Fashion Theory: Statistics and the ‘wrong size bra’

If you have read any newspaper or magazine article where the topic of bra size comes up, you will probably have seen the often quoted statistic that 70-85% of women are wearing the wrong size bra. Apparently. I did a small amount of digging into this at the end of last year and discovered very little readily available evidence to support this widely reported claim:

Image by lipstickloriThankfully, I did find one cited academic source that was available to me online. Wikipedia states that “80–85% of women wear the wrong bra size” linking to Breast size, bra fit and thoracic pain in young women: a correlational study by Katherine Wood (School of Health Science, Victoria University, Melbourne, Australia). The study had a sample size of thirty young women (aged 18–26 years), all with self-reported back pain. It is also worth noting that the introduction to the abstract states that: “A single sample study was undertaken to determine the strength and direction of correlations between: a) breast size and thoracic spine or posterior chest wall pain; b) bra fit and thoracic spine or posterior chest wall pain and; c) breast size and bra fit.” So, as far as I could tell, the most often quoted statistic on women wearing the wrong size bra comes from study with a very small sample size that was not designed to discover how many women in the world are wearing the wrong size bra. It wasn’t even designed to work out how many women in Melbourne are wearing the wrong size bra!

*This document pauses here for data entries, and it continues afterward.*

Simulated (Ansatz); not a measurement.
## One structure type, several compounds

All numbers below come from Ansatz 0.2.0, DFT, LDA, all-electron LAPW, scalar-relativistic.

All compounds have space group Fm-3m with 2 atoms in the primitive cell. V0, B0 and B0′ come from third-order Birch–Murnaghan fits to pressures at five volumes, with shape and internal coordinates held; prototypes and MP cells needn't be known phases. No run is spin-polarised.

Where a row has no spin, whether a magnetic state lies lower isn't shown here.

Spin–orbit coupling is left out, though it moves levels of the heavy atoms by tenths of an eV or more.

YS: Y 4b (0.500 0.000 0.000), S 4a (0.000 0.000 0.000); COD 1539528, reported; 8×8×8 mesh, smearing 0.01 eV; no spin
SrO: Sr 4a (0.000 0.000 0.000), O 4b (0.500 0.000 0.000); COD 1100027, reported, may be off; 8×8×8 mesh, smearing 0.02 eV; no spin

It turns out that Catherine Clavering of Kiss Me Deadly has also done some poking around on this subject, resulting in a fascinating article for The Lingerie Addict entitled Bra Fit Science: Why Sampling Methods for Lingerie Research Matter. She discusses why using findings of a study by Portsmouth Breast Health Research – a study using 45 women from Portsmouth, UK – cannot be used to prove that 80% of women are wearing the wrong size bra. Clavering points out: “On the basis of sample size and geographic distribution alone, you can’t really use this study to demonstrate much about the UK as a whole in terms of bra fitting, and you certainly can’t use it to demonstrate anything about women all over the world.” If you are unsure of the many ways you should be questioning this type of statistic, that article is well worth a read! In fact, if I’d found it in the first place, I wouldn’t have needed to to waste an entire afternoon getting cross about the number of women who are apparently wearing the wrong size bra. [Note to self: Always check The Lingerie Addict first.]